10. From the above citation it’s evident that in making a decision on whether to transfer a suit or not the court has to consider the following: balance of convenience; questions of expense; interest of justice and possibilities of undue hardship.

11. The applicant’s grounds for having Tononoka Children’s Case No.E063 of 2022 transferred are; that the events leading to the filing of the suit occurred in Nyakach, Kisumu County; that all his witnesses are based in Nyakach, Kisumu County and therefore it would be a toll order for him to transport them to Mombasa. The respondent on the other hand has argued that the application is a delaying tactic and that the court has developed a hybrid system whereby matters are heard both virtually and physically thus the applicant’s witnesses don’t have to travel to Mombasa. That she is expectant and travelling to Nyando would be strenuous to her.

12. It is the Applicant who filed the suit before the subordinate court. He must have been aware that under section 15 of the Civil Procedure Act a suit ought to be filed at the place where the defendant resides or where the cause of action arose. The defendant still resides in Mombasa. The child, who is the subject of the proceedings before the Children Court, resides with the mother.

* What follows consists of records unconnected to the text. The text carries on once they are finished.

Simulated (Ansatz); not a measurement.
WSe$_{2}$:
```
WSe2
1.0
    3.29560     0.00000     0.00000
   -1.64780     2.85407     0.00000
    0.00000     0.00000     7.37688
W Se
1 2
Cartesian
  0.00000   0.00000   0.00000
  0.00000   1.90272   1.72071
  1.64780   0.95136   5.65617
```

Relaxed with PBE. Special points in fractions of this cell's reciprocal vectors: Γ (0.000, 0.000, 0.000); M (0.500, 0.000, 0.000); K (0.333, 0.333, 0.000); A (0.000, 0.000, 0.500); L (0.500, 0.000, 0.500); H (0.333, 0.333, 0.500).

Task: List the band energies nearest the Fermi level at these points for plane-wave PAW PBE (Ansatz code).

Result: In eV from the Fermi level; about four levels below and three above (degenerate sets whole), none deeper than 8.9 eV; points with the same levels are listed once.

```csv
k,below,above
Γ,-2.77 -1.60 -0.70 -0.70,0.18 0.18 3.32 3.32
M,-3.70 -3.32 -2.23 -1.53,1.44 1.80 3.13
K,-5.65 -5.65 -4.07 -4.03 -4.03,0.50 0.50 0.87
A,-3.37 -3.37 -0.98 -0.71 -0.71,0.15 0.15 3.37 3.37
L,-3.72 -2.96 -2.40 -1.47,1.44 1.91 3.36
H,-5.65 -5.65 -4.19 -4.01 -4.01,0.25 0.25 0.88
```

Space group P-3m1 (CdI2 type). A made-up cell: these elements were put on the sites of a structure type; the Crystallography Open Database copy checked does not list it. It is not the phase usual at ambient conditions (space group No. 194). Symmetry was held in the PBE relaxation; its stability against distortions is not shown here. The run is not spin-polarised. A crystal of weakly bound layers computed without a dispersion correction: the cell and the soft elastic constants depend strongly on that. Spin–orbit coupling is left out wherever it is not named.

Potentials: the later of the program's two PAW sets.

13. On the issue of expenses, it’s my view that if this matter is transferred to Nyando Law Courts, the respondent will incur expenses similar to those the applicant is presently incurring as she might then have travel to Nyakach/Nyando with her witnesses. Thus this court has to strike a balance. Further the judiciary has developed a hybrid system whereby a court can hear matters either virtually or physically. This has enabled the courts to hear and determine cases expeditiously. Thus it’s my view that with the hybrid system neither the applicant’s nor respondent’s witnesses have to travel for court’s hearing. The applicant has not complained of any likely bias against him by the Tononoka Court.

14. Accordingly, it’s my finding that the applicant has not made out a case for the transfer of the case before the subordinate court. I am guided by case of SMM v AM [2020]eKLR where the court stated:-"… Further still, with the electronic case management directions in place, witnesses if necessary can testify virtually…The claim that it will be costly for the applicant and witnesses to travel to Mombasa, the same will be the position for the plaintiff if she were to travel to Milimani in Nairobi. Litigation is all about inevitable expenditure. In my view, the case has been pending for over one year now. Parties should fast track the hearing and have the matter concluded.”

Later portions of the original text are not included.